Cleric Playtest: Protection Domain

Here’s a look at a Protection domain for clerics that Baron’s player and I came up with.

Breaking a few major “rules” of 5E by allowing the cleric to cast an Abjuration spell that requires Concentration and removing the Concentration requirement, and gaining the ability to affect multiple targets with their single-target Abjuration spells when using higher spell slot levels, this subclass may end up being “too good” as written.  If there are broken combos to be found with the synergies between these abilities, I have faith in Vic (Baron’s player) to find them.

Protection Domain

<Insert fluff that no one reads here>

Protection Domain Spells

Cleric Level Spells
1st Protection from Good and Evil, Shield of Faith
3rd Protection from Poison, Warding Bond
5th Magic Circle, Protection from Energy
7th Guardians of Faith, Stoneskin
9th Antilife Shell, Circle of Power

Bonus Proficiency

When you choose this domain at first level, you gain proficiency with heavy armor.

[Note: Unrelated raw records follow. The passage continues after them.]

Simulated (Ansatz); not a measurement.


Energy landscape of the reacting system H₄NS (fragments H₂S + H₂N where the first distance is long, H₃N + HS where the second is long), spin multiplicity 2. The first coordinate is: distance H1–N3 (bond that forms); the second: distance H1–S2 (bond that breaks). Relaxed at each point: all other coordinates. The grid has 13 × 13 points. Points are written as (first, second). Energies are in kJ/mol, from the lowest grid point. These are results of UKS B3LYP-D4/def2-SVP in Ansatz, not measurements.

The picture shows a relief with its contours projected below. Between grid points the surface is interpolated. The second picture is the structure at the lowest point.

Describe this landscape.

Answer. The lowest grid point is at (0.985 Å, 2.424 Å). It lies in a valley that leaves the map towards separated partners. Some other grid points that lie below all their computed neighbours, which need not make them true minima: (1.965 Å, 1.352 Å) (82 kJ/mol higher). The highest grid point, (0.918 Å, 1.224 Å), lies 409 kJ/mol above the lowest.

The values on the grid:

Channel Divinity: Set Ward

Beginning at 2nd level, when you cast an abjuration spell with a duration which requires concentration, you may expend one use of your Channel Divinity class feature to remove the concentration requirement from the spell.  It lasts for its full duration.

Shared Protections

At 6th level, when you cast an abjuration spell which affects one target and has a duration which requires concentration using a higher level spell slot, you can choose to affect one additional target for each spell slot level higher than the spell’s base level.  If the spell already grants this ability, such as the Banishment spell, this feature grants no additional effect.  Additionally, if the spell has a range of touch, the range increases to 30 feet when cast with a higher level slot.  Once you use this ability, you must complete a long rest before using it again.

Divine Strike

At 8th level, you gain the ability to infuse your weapon strikes with divine energy.  Once on each of your turns when you hit a creature with a weapon attack, you can cause the attack to deal an extra 1d8 damage of the same type dealt by the weapon to the target.  When you reach 14th level, the extra damage increases to 2d8.

Hardened Soul

At 17th level, you gain resistance to slashing, piercing, and bludgeoning damage.